I love asking if people enjoy what they currently do, and then following it up with, “What would you rather do instead for work?” The pause, slight head tilt and minimal smile is present in the response usually. At times we are then able to unpackage it a bit more- why didn’t you do that? Are you still working towards that? What’s holding you back?
Fear. It comes back to fear always. “What if no one likes my blog, what if I don’t have the money to pay the bills, what if I invest money in the product and it doesn’t end up working? What if I can’t find the investors for it.”
Recently, I found out about a job opening that I have both experience in and a passion for. I’m not in the market for a job at this time, but still the thought intrigued me- What If I did take it on? In moments… like 5 minutes later, I had already built this scenario in my ahead.
Thought Process: Wow, what a great opportunity, I bet I would love that! How would I fit it into my current schedule? What in my current schedule would I have to give up? What if I wasn’t as good as they thought I would be for the job? I would have to work weekends again and Chris is only off on weekends- when would we have time together? What would I do when Chris gets his next work assignment? What if our marriage starts failing because we never have time together? We are going to need years of counseling to recover.
Back to Reality: They had not even offered me the job or asked me to come in for an interview. Instead we had great dialogue and I was in route with Chris for a dinner date.

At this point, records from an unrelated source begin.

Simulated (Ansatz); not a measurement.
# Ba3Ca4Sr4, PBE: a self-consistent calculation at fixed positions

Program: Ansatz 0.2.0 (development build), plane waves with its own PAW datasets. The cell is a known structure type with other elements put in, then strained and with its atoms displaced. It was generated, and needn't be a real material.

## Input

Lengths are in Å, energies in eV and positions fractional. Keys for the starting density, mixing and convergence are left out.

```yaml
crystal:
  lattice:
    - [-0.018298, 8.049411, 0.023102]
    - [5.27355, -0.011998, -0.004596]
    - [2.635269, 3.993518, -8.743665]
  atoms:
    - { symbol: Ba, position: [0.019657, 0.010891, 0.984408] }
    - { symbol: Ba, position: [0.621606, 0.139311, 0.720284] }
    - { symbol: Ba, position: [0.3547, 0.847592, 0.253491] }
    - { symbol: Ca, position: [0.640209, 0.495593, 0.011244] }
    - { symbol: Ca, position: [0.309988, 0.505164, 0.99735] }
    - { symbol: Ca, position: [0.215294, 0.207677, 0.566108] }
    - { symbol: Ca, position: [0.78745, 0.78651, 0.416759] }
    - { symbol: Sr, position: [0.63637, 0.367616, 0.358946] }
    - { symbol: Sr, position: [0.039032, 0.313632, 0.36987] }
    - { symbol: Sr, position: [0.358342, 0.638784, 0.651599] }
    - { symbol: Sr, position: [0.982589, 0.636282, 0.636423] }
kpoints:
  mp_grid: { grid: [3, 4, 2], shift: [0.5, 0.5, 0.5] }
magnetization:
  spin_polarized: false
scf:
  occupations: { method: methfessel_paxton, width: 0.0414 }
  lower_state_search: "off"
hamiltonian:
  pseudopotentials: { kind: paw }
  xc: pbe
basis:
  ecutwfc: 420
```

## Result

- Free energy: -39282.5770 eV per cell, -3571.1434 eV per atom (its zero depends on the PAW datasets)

Don’t Judge me. Please. I share that because there are so many dreams I have. Dreams that everyone around us have, but we don’t pursue them because we are crippled by fear, and it’s not even the next step. Usually the fear is several steps down the road that we have already committed to happening, so we stop all together. I recently met an amazing woman who has a dream of having her own talk show one day where women all around the world would share their stories. Her pitch for it is much better than that, but that is the concept. As we talked about our fears for our own dreams, we identified the next step- Mine was a business plan, hers was to Buy the Microphone.
No company, organization or concept was built overnight- small diligent steps with resilient persistence.
What is the next step for you? Start There… nothing else.